In contrast, sparse disks build a multi-level abstraction over the data in the form of grain tables and grain directories. If ransomware manages to overwrite these records, recovery can be very arduous. This VMDK format is becoming increasingly common as it allows for gradual disk expansion and removes the need for preallocating the whole disk during the creation of a virtual machine.
If you’re struggling to navigate all the different types of VMDK files, we recommend the now lost but fortunately archived Technical Note, which provides a great desription of their format. Another stepping stone can be the source code of QEMU, a open-source virtualization software, which supports VMDK.
Upon examining the file using a hexeditor, we found that the first 63 MB and the last 1.5 KB of the total 17 GB were encrypted. So there’s a chance that some data may be recoverable. It’s fairly common for ransomware to encrypt the beginning and the end of the disk. That’s because modern file systems, such as NTFS, often back up their control structures, which contain files’ metadata and much more, at the end of the disk. Thus, by encrypting the beginning and end of the disk, ransomware minimizes the chance of data recovery, while saving time that would be wasted by encrpyting the entire disk.

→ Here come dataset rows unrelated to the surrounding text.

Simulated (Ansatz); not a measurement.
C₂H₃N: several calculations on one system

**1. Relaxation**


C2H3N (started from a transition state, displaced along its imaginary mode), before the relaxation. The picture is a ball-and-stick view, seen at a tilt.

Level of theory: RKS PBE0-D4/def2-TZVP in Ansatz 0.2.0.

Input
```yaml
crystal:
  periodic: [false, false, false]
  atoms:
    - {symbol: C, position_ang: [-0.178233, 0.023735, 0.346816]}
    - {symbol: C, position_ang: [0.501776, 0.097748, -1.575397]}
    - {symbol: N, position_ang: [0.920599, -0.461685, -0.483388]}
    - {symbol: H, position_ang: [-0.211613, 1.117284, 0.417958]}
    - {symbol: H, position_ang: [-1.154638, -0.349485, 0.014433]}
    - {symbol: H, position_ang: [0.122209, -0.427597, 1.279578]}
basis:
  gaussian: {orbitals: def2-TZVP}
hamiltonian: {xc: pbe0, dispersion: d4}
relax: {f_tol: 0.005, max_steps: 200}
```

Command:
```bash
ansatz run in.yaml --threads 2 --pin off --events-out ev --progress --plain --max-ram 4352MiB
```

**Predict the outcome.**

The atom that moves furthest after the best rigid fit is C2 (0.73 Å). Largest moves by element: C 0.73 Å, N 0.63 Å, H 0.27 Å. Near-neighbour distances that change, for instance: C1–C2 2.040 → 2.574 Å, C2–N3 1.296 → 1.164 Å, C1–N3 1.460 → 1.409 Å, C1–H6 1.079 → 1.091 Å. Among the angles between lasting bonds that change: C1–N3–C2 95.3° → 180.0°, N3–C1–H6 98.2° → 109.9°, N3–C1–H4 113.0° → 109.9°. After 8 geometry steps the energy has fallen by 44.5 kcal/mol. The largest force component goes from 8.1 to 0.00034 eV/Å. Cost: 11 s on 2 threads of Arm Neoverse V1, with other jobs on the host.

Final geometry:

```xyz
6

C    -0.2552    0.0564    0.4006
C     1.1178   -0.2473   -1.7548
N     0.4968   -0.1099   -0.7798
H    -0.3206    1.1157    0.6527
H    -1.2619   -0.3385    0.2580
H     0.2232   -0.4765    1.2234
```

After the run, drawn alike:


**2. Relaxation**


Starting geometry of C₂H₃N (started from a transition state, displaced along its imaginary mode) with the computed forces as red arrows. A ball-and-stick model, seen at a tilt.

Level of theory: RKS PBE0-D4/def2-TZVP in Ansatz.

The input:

It’s always a good idea to go the easy route first. In our case, let’s try to boot the VMDK in VMWare or at least attach it to an existing virtual machine. According to the aforementioned VMDK specification, flat virtual disks actually consist of at least two files. The first one, the descriptor, specifies the structure of the virtual disk. VMWare uses this file, among other things, to understand the structure of virtual disks that consist of multiple files. Since the descriptor is usually a terse text file, ours was lost due to the ransomware attack; therefore, we have no choice but to create a new one.
The fastest way to get a valid descriptor is to have VMWare Workstation generate one. To achieve this, let’s create a virtual machine with a flat virtual disk with the required size, in our case 17 GB. We do this by checking “Allocate all disk space now” when creating the disk. Next, select “Store virtual disk as a single file” so that the created disk adheres to the format of the disk being recovered, which consists of a single file.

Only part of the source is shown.